Former Holden chief Mark Reuss says the new mid-size Malibu sedan will help boost sales of the bigger Commodore in New Zealand and Australia.
The Malibu is expected to go on sale in both markets next year. It was launched at the Shanghai and New York motor shows last week wearing a Chevrolet badge.
Reuss told website GoAuto that he believed the front-drive Malibu would attract a different audience to the Commodore. He said the difference would shore up Australian production of Holden's rear-wheel drive models, including the Commodore.
"While you see other carmakers converging on one type of vehicle we're going to have two different vehicles that will offer something different and that's important," he said.
"And I don't think the Malibu is too close in size to the Commodore," he added.

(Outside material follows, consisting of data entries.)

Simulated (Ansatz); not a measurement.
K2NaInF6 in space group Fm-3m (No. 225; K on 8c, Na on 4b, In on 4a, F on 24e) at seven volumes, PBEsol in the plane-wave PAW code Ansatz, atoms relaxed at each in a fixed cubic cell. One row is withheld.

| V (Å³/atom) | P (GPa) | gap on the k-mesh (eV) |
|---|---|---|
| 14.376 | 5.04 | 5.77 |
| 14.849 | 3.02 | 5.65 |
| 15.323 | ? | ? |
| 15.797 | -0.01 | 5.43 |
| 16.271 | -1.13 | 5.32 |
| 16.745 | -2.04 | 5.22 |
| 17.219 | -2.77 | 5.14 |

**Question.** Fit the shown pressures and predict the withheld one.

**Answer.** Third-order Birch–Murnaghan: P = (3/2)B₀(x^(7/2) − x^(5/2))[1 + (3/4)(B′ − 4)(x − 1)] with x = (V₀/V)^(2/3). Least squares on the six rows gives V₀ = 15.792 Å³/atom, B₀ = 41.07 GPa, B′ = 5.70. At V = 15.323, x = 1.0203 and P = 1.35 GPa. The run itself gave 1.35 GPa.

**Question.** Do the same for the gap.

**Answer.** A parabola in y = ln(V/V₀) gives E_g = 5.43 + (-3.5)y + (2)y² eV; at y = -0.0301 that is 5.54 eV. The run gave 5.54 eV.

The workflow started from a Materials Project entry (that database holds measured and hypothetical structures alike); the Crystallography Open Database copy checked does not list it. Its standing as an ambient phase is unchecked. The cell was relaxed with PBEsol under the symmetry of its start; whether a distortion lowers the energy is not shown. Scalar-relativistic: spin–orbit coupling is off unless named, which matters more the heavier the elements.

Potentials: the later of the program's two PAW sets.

Reuss said both models would result in higher overall Holden sales. Buyers who may never have chosen a Commodore would consider a Malibu, increasing sales volume and profitability to help sustain the company's front-wheel drive (Cruze) and rear-wheel drive (Commodore/Caprice/ute) manufacturing operations in Adelaide and Melbourne.
Reuss hinted at the possibility of further variants of the Malibu, which has so far appeared only in sedan guise. He did not discount the possibility of a Malibu wagon in the future.
Malibu will be sold in up to 100 countries from next year. It will be built in South Korea, China and two US plants. The NZ and Australian model range will come from General Motors' plant in South Korea, a former Daewoo facility.
Malibu is based on the same global platform that underpins America's Buick Regal and LaCrosse, the new Saab 9-5 and Europe's Opel/Vauxhall Insignia.
Holden parent General Motors says the car's exterior design - wide stance, broad shoulders - picked up cues from the Chevrolet Camaro and Corvette muscle cars.
The Malibu destined for Downunder will look slightly different from the show car. It will feature the same multi-element headlights, rear haunches with a distinct Coke bottle kink and Corvette-style dual-round tail-lights, but will carry a Holden-specific front-end.
Inside, the dual-cockpit is finished with soft-touch surfaces and ice-blue ambient lighting along the centre stack dials, instrument panel and storage pockets. Holden sales and marketing chief John Elsworth said Malibu reflected the same focus on quality and technology as seen in the smaller Cruze range.
"Malibu will represent another major step forward in the Holden product offensive, filling a gap in our model line-up between Cruze and Commodore models," he said.
"We think it will really hit the mark. From the Camaro-inspired exterior design and sleek interior to the dynamic performance capabilities, it is another great example of the sophistication we're building into our new-generation global vehicles.
"We'll offer high-performing fuel-efficient engines, a high level of safety and a range of features and technologies to appeal to customers in the competitive mid-size segment."
Malibu will be powered by a range of four-cylinder engines expected to be borrowed from the Insignia range in Europe. The line-up includes 1.6- and 2-litre turbocharged four-cylinder petrol engines, a 2-litre turbo-diesel and a Holden-sourced 2.8-litre turbo-petrol V6, all matched with six-speed transmissions.
The Malibu could also inherit a range of Insignia technologies offered in Europe, including an electric park brake, satellite-navigation, a FlexRide variable suspension damping system, rain-sensing wipers, tyre pressure monitoring, intelligent headlights with washers, heated/leather power seats, dual-zone climate-control and alloy wheels sizes of up to 19-inch.